France’s Macron makes U-turn on fuel-tax increases in face of ‘yellow vest’ protests

Reuters
A protester wearing a yellow vest is shown holding a flag near burning debris at the approach to the A2 Paris-Brussels highway, Dec. 4, 2018.

France’s prime minister on Tuesday suspended planned increases to fuel taxes for six months in response to weeks of sometimes violent protests, the first major U-turn by President Emmanuel Macron’s administration after 18 months in office.

In announcing the decision, Prime Minister Edouard Philippe said anyone would have “to be deaf or blind” not to see or hear the anger on the streets over a policy that Macron has defended as critical to combating climate change.

“This anger, you’d have to be deaf or blind not to see it or hear it,” Philippe said in an address.

“The French who have donned yellow vests want taxes to drop, and work to pay. That’s also what we want. If I didn’t manage to explain it, if the ruling majority didn’t manage to convince the French, then something must change.”

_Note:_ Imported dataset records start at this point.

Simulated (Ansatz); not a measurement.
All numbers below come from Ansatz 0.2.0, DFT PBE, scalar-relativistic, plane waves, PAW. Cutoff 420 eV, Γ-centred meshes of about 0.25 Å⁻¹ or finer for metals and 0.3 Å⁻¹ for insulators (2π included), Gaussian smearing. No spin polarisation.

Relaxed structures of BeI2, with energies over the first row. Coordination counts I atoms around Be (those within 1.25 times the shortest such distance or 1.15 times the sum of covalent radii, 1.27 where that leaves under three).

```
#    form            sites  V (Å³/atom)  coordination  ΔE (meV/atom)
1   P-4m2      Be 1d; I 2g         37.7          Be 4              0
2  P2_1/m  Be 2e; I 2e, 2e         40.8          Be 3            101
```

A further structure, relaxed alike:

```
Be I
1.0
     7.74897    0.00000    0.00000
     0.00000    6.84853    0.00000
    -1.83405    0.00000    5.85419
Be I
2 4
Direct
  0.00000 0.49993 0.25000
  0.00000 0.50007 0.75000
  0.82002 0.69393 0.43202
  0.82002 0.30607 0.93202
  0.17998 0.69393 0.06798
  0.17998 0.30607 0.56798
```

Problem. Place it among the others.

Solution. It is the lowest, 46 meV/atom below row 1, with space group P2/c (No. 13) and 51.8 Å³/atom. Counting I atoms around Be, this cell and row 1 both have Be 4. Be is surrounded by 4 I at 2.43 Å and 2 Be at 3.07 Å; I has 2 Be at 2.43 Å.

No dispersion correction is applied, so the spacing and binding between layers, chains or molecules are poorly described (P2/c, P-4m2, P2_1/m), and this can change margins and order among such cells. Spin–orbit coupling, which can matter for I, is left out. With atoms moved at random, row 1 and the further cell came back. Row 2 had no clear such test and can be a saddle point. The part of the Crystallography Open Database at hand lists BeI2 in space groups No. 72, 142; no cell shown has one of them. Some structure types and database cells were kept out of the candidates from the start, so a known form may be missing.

As well as a six-month delay in introducing the carbon-tax increases, Philippe said the period would be used to discuss other measures to help the working poor who rely on vehicles to get to work and go to the shops.

Earlier officials had hinted at possible increases to the minimum wage, but Philippe did not make any such commitment.

He warned citizens, however, that they could not expect better public services and to pay lower taxes, and that therefore compromises needed to be made on both sides.  

The so-called “yellow vest” protest, which started on Nov. 17 as a social-media protest group named for the high-visibility jackets all motorists in France must have in their cars, has focused on denouncing a squeeze on household spending brought about by Macron’s taxes on fuel.

However, over the past three weeks the protests have evolved into a wider, broadbrush anti-Macron uprising, with many criticizing the president for pursuing policies they say favor the rich and do nothing to help the poor, and some violent fringe groups calling for the president to go.